I blame the potato salad.
My husband thinks it was the day drinking, but no way could two weakish margaritas and a mai tai be responsible for the throbbing head, dizziness, feverish sweat and lurching, gurgling stomach — not even the Wildcats’ lackluster performance on the court below us could be blamed for my queasiness.
Had to be the potato salad. It just had to be.
But I guess I should rewind. To the beginning.
So, six hours earlier, we were at a University of Arizona alumni tailgate party in San Antonio … Oh wait, I think I need to back it up a bit more.
So, four days earlier I’d suggested a day trip to Phoenix, just a lil’ somethin’ somethin’ to do during No. 3’s spring break. We never travel for spring break. Or fall break. Or rodeo break. But it seems like three-quarters of Tucson does and I suffer from acute FOMO.
“We could hit the Nike store up there,” I offered, knowing No. 3 would love that.
Joe looked at his work calendar. “Sure, we could do that.”
That was Sunday.
Monday morning, I walked into the house after my regular morning workout to be greeted by No. 2, grinning wildly.
“Guess what?! We’re going to San Antonio!” she shouted.
“Huh?”
Her dad emerged from the office.
“What if we went to San Antonio to watch the Wildcats in the Sweet 16?” he said, referring to our beloved hometown college team in the NCAA basketball tournament and playing just three days later. Every year, the homers in the house fill out at least one NCAA bracket with the Wildcats in the championship game, winning the whole shebang. This was the year it looked like it could really, truly happen.
“It’s a 12-hour drive, so we’d want to fly,” he said.
“Yeah, that would be an awful drive,” I agreed, imagining No. 2 complaining at every mile. “Ugh, I can’t even imagine.”
As it turned out, I didn’t have to.
At 8 a.m. Wednesday morning, the Subaru was loaded up for San Antonio. Oops. Jumped ahead again. Sorry, let me flip it in reverse to Tuesday night.
After Joe spent the day finding an AirBnB on an unappetizingly named street (Locust), secured game tickets, a rental car AND a 10:15 a.m. flight to San Antonio, I heard him muttering.
“What the … Oh no. No no no no no no no no …”
This is gonna be bad, I thought and then started guessing what may have gone wrong. The possibilities were endless. The AirBnB fell through, the rental car was a two-seater, we didn’t have tickets to the right game, the Wildcats were actually playing in San Antonio, Missouri …
“Ummmm, it looks like I made an awful mistake,” he said. “I was trying to check us in for our flight and the site wouldn’t let me and I couldn’t figure out why and then I looked closer at our tickets and the date on them is April 20. I made the reservations for next month. Oh my God! I had so many windows on my computer. I guess I clicked the wrong one.”
I laughed.
Classic. Yup, that is exactly how he rolls — and so we rolled, all 868 miles to San Antonio.

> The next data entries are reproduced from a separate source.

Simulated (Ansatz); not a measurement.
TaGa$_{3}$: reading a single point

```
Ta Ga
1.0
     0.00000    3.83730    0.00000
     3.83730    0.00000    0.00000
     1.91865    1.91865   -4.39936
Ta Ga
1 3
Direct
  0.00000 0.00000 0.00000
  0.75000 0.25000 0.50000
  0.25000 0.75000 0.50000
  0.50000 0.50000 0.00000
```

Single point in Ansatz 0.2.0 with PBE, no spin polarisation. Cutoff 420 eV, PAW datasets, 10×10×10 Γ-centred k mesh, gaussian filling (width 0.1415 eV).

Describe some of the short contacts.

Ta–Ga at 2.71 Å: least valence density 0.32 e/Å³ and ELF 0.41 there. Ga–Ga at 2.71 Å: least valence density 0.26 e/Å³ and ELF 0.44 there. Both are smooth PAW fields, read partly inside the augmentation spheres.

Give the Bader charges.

Driving through West Texas was so soul sucking that the DPS traffic stop for speeding was actually a welcome twist.
All in all, the trip wasn’t terrible. I definitely enjoyed pointing to every rustic, adobe building and yelling, “Kids! Look! It’s the Alamo!” It never got old. For me.
We got to meet up with friends we don’t see often and when we walked to the game together, all full of hope, it was cool when people driving by in cars — with Texas plates so they didn’t come all the way from Tucson (not that it’s a competition) — would see us flying our Wildcat red and honk and yell.
Another bonus: great tacos at Torchy’s, a joint that makes life better by letting you swap lettuce for queso but only if you tell the server to “make it trashy.”
At this point, now that we have some distance — from Texas and the loss — I think we’ve recovered from the disappointment and I think we may even have had fun*. I do know this: I’m never eating potato salad again. Ever.




*Definitely NOT during the game. That was excruciating — and not just because I felt like I might die.